An employee worked for the local authority’s social services department as a Contact Assessment Worker.

Her role was to supervise and assess contact sessions between children and adults in circumstances where, under the relevant legislation, the defendant was under a legal duty to safeguard the child’s emotional or physical wellbeing.

The employee had access to the social services records held on the defendant’s computer system. She was not, however, working on any files relating to the claimant or her children at any time.

Whilst she was at work, she accessed records relating to the claimant’s police complaint about her ex-husband. The images/documents were sent or shown to the husband, who told others within the community.

The claimant became concerned for her safety and alleged that she suffered distress and anxiety.

The claimant brought proceedings against the defendant, alleging that it was liable for the employee’s actions, which it was common ground had breached the claimant’s rights under the General Data Protection Regulations (EU 2016/679), at common law and under the Human Rights Act 1998. There was a personal injury element in the form of a claim for psychiatric injury.

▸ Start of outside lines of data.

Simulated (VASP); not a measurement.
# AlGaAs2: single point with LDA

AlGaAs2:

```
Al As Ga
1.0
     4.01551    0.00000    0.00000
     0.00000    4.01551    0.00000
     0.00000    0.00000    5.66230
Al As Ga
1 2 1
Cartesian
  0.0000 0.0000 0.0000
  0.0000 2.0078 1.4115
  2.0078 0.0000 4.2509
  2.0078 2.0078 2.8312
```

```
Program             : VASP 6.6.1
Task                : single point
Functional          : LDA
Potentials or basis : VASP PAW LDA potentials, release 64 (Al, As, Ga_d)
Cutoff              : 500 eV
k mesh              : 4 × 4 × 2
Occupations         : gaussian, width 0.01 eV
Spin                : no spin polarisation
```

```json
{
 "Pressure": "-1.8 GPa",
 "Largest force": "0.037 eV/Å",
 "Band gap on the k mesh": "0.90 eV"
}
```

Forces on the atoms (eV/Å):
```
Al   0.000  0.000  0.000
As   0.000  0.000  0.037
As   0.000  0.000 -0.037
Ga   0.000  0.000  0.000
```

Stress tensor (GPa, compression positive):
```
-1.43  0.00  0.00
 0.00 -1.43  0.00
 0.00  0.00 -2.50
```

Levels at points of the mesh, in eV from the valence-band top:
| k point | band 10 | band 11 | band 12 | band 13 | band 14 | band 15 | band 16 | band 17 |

The Judge rejected the claimant’s arguments. It concluded that the different approach adopted in the sexual abuse cases was a ‘principled’ one which focuses on the fact that the wrongdoer is the very person to whom the defendant has entrusted the care, custody, or education of the victim. It is not enough, however, for the employment to present the wrongdoer with the opportunity to abuse their position, however sensitive the subject matter they are tasked to deal with.

This is an important case with ramifications for local authorities and their data in cases where injury, distress or anxiety has been sustained.